12 And the king rose in the night, and said to his servants, "I will tell you what the Syrians have prepared against us. They know that we are hungry; therefore they have gone out of the camp to hide themselves in the open country, thinking, 'When they come out of the city, we shall take them alive and get into the city.'" 13 And one of his servants said, "Let some men take five of the remaining horses, seeing that those who are left here will fare like the whole multitude of Israel that have already perished; let us send and see." 14 So they took two mounted men, and the king sent them after the army of the Syrians, saying, "Go and see." 15 So they went after them as far as the Jordan; and, lo, all the way was littered with garments and equipment which the Syrians had thrown away in their haste. And the messengers returned, and told the king. 16 Then the people went out, and plundered the camp of the Syrians. So a measure of fine meal was sold for a shekel, and two measures of barley for a shekel, according to the word of the Lord. 17 Now the king had appointed the captain on whose hand he leaned to have charge of the gate; and the people trod upon him in the gate, so that he died, as the man of God had said when the king came down to him. 18 For when the man of God had said to the king, "Two measures of barley shall be sold for a shekel, and a measure of fine meal for a shekel, about this time tomorrow in the gate of Sama'ria," 19 the captain had answered the man of God, "If the Lord himself should make windows in heaven, could such a thing be?" And he had said, "You shall see it with your own eyes, but you shall not eat of it." 20 And so it happened to him, for the people trod upon him in the gate and he died.
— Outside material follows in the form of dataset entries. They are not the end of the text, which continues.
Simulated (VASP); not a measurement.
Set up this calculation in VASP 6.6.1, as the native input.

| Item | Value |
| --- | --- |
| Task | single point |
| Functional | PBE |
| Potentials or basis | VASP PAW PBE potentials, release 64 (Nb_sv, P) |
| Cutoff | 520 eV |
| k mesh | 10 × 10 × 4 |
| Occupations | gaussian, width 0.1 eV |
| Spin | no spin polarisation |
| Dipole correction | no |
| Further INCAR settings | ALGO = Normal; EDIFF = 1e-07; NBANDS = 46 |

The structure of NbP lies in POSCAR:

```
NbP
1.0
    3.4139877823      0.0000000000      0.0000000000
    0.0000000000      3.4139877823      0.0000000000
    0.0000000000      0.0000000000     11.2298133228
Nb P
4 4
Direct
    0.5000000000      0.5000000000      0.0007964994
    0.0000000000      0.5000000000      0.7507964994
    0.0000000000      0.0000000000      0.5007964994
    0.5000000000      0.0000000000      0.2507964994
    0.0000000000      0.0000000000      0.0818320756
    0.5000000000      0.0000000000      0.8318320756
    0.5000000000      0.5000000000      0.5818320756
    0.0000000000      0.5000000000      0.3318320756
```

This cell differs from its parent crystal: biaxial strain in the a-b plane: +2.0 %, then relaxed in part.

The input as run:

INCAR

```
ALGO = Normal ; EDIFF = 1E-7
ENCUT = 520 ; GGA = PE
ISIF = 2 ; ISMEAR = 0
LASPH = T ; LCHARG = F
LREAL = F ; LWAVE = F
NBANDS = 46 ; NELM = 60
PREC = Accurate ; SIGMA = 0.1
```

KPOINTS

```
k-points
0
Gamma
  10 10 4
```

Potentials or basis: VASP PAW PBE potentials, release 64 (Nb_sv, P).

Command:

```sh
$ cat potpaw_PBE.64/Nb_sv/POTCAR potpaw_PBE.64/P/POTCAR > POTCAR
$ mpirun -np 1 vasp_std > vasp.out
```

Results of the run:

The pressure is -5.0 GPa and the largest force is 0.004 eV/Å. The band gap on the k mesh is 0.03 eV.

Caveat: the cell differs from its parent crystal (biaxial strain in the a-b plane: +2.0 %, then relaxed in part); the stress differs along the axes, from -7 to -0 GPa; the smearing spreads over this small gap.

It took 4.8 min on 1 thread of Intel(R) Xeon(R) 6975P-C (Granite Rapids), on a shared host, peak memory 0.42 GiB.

The Shunammite Woman's Land Restored

81 Now Eli'sha had said to the woman whose son he had restored to life, "Arise, and depart with your household, and sojourn wherever you can; for the Lord has called for a famine, and it will come upon the land for seven years." 2 So the woman arose, and did according to the word of the man of God; she went with her household and sojourned in the land of the Philistines seven years. 3 And at the end of the seven years, when the woman returned from the land of the Philistines, she went forth to appeal to the king for her house and her land. 4 Now the king was talking with Geha'zi the servant of the man of God, saying, "Tell me all the great things that Eli'sha has done." 5 And while he was telling the king how Eli'sha had restored the dead to life, behold, the woman whose son he had restored to life appealed to the king for her house and her land. And Geha'zi said, "My lord, O king, here is the woman, and here is her son whom Eli'sha restored to life." 6 And when the king asked the woman, she told him. So the king appointed an official for her, saying, "Restore all that was hers, together with all the produce of the fields from the day that she left the land until now."

Hazael Becomes King of Syria

7 Now Eli'sha came to Damascus. Ben-ha'dad the king of Syria was sick; and when it was told him, "The man of God has come here," 8 the king said to Haz'ael, "Take a present with you and go to meet the man of God, and inquire of the Lord through him, saying, 'Shall I recover from this sickness?'" 9 So Haz'ael went to meet him, and took a present with him, all kinds of goods of Damascus, forty camel loads. When he came and stood before him, he said, "Your son Ben-ha'dad king of Syria has sent me to you, saying, 'Shall I recover from this sickness?'" 10 And Eli'sha said to him, "Go, say to him, 'You shall certainly recover'; but the Lord has shown me that he shall certainly die." 11 And he fixed his gaze and stared at him, until he was ashamed. And the man of God wept. 12 And Haz'ael said, "Why does my lord weep?" He answered, "Because I know the evil that you will do to the people of Israel; you will set on fire their fortresses, and you will slay their young men with the sword, and dash in pieces their little ones, and rip up their women with child." 13 And Haz'ael said, "What is your servant, who is but a dog, that he should do this great thing?" Eli'sha answered, "The Lord has shown me that you are to be king over Syria." 14 Then he departed from Eli'sha, and came to his master, who said to him, "What did Eli'sha say to you?" And he answered, "He told me that you would certainly recover." 15 But on the morrow he took the coverlet and dipped it in water and spread it over his face, till he died. And Haz'ael became king in his stead.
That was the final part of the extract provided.